Last month, AFP reported that the Islamic State had established a marriage bureau to help jihadists find brides. It was a troubling sign that ISIL and its self-proclaimed caliphate believed it would be around for a while. Since then, the group has been digging in:
In the Syrian city of Raqqah on the banks of the Euphrates River, Islamic State militants are busy building a capital fit for their followers.
Human rights observers say they have stoned women to death for adultery, while residents report that religious textbooks have been imported for schools and the market flooded with black cloaks for girls as young as 6 years old. Even as it wages war on multiple fronts, the group has had time to focus on the details, recruit thousands into its forces and celebrate victories by parading the heads of its enemies.
It sounds ghastly. According to one resident, via Bloomberg News, accused thieves have their hands cut off, which is a punishment right out of the Middle Ages. So far, it seems beyond the Syrian government’s ability to stop. The NY Times reports that part of ISIL’s success is coming from its professionalism, which it’s getting from middle-aged former officers in Saddam Hussein’s military. Many of these officers were banned from participating in Iraq’s post-war government, the ones that weren’t simply imprisoned, I mean. Now they’re getting revenge.

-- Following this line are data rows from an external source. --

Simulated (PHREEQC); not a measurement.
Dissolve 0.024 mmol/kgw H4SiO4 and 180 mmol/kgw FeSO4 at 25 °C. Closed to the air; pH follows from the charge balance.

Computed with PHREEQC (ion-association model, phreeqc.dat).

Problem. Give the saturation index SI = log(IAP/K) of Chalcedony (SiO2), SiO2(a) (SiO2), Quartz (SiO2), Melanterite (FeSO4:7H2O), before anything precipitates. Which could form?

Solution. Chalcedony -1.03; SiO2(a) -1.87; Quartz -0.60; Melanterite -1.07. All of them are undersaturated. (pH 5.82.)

Meanwhile, U.S. airstrikes against ISIL are only occurring in Iraq. President Obama has not yet announced what he wants to do about ISIL in Syria, but it’s already leading to grumbles from Congress. If this all seems vaguely familiar, that’s because last year at about this time, Obama proposed airstrikes in Syria—only against the Syrian government rather than rebel groups. He was firmly rebuffed by most of the Democrats and the Republicans and with little public support, he didn’t press the issue.
Here we are again, only given recent developments, I think he’d receive much broader acceptance for military action—if only he would ask for it. At this point, the American public probably won’t make the distinction between airstrikes in ISIL-controlled Iraq and airstrikes in ISIL-controlled Syria. Legally, however, Obama is stretching his authority to commit airstrikes in either country. The 2002 Authorization for the Use of Military Force in Iraq was explicitly directed at toppling Saddam Hussein and his supporters. The 2001 AUMF was directed at Al Qaeda and its affiliated groups, which have rejected ISIL. Which means, if we really want to make a military confrontation with ISIL kosher, Congress needs to pass a new AUMF. Will Nobel Peace Prize awardee Obama have the stones to ask Congress for a war authorization? I’m not holding my breath, which means you might as well get used to thinking of Raqqah as the ISIL capital city.
What do you think? Should the U.S. be declaring war on ISIL, even a limited war of airstrikes?